Finnish utilities Fortum and Teollisuuden Voima (TVO) have entered into co-operation with Maersk Oil and Maersk Tankers, part of the Danish A.P. Moller – Maersk Group, aiming to develop a joint carbon emissions abatement project in the area of Carbon Capture and Storage (CCS).
The partners wish to combine carbon capture at the Meri-Pori power plant with CO2 transportation by Maersk Tankers’ vessels and geological storage. Maersk Oil will investigate the possibility of providing final CO2 storage in the depleting oil and gas fields of the Danish North Sea, as well as the potential use of CO2 for Enhanced Oil Recovery (EOR). The aim is to capture, transport and store in excess of 1.2 million tonnes CO2 per year. Fortum and TVO have previously selected Siemens Energy as the CO2-capture technology partner for the project.

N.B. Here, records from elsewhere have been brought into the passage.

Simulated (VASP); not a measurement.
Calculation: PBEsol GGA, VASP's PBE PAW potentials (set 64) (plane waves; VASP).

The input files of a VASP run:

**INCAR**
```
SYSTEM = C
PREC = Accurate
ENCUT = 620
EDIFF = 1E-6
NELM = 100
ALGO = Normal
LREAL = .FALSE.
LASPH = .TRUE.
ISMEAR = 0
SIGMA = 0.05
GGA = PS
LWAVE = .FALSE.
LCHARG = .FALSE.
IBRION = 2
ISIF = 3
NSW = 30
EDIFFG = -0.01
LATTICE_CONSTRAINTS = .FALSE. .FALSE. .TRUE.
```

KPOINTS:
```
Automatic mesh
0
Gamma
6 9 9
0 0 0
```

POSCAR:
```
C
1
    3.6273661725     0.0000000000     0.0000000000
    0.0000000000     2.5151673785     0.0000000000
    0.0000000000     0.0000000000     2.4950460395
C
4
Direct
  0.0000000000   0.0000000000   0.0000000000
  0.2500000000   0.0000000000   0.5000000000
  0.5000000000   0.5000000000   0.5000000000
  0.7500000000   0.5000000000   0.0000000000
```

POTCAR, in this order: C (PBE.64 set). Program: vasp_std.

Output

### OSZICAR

Subject to successful project development, the project will seek qualification for funding under the European Union’s CCS Demonstration Programme. The selection for this funding is expected to take place in 2011 and the final investment decision in 2011-2012. The project aims to be in operation by 2015.
“CCS has the potential to become one of the key solutions in climate change mitigation. Maersk’s solid experience with sea transport and oil production in the North Sea, combined with the power plant expertise of Fortum, TVO and Siemens, make the project a very strong candidate for demonstrating CCS technology”, says Tapio Kuula President and CEO of Fortum.
“Shipping CO2 in tanker vessels is a cost efficient and flexible way to get CO2 from power plants to offshore storage sites, which makes it a suitable solution for large CO2 emission sources such as coal-fired power plants, especially in the emerging phase of CCS,” says Søren Skou, CEO of Maersk Tankers and member of the A.P. Moller – Maersk Group’s Executive Board.
“We believe CCS technology and enhanced oil recovery based on CO2 have the potential to become key solutions to the energy security and the climate change challenges currently facing Europe. By actively partnering in such innovative projects we now step up our efforts of investigation as to whether these technologies are viable and sustainable solutions, on which future business can be developed”, says Jakob Bo Thomasen, CEO of Maersk Oil and member of the A.P. Moller – Maersk Group’s Executive Board.
The coal-fired power plant is located at Pori on the west coast of Finland and has an installed capacity of 565 MW. The CCS demonstration is planned to process approximately 50 percent of the plant’s flue gas and to capture 90 percent of the CO2 it contains with Siemens’ proprietary post-combustion capture technology. Therefore it reduces CO2 emissions in excess of 1.2 million tonnes annually. Meri-Pori's CCS demonstration is among the largest post-combustion capture projects yet announced in Europe, the first to combine shipping, cross border transportation between two EU countries and enhanced oil recovery options.
Maersk Tankers already has the blueprints to build tanker vessels for the transport of CO2 from emission sources to storage sites. The vessels will be semi-pressurised and semi-refrigerated, keeping the CO2 liquid. Maersk Tankers has designed the vessels, based on years of experience with transportation of liquefied petrochemicals and natural gas, and in accordance with global standards.
As an oil and gas company with in-depth experience of safely and efficiently managing extraction from geological formations, Maersk Oil has the necessary knowledge and expertise required to implement CO2 storage in depleting offshore oil and gas fields. On this basis Maersk Oil is in the process of identifying suitable offshore sites in the North Sea for CO2 storage and EOR.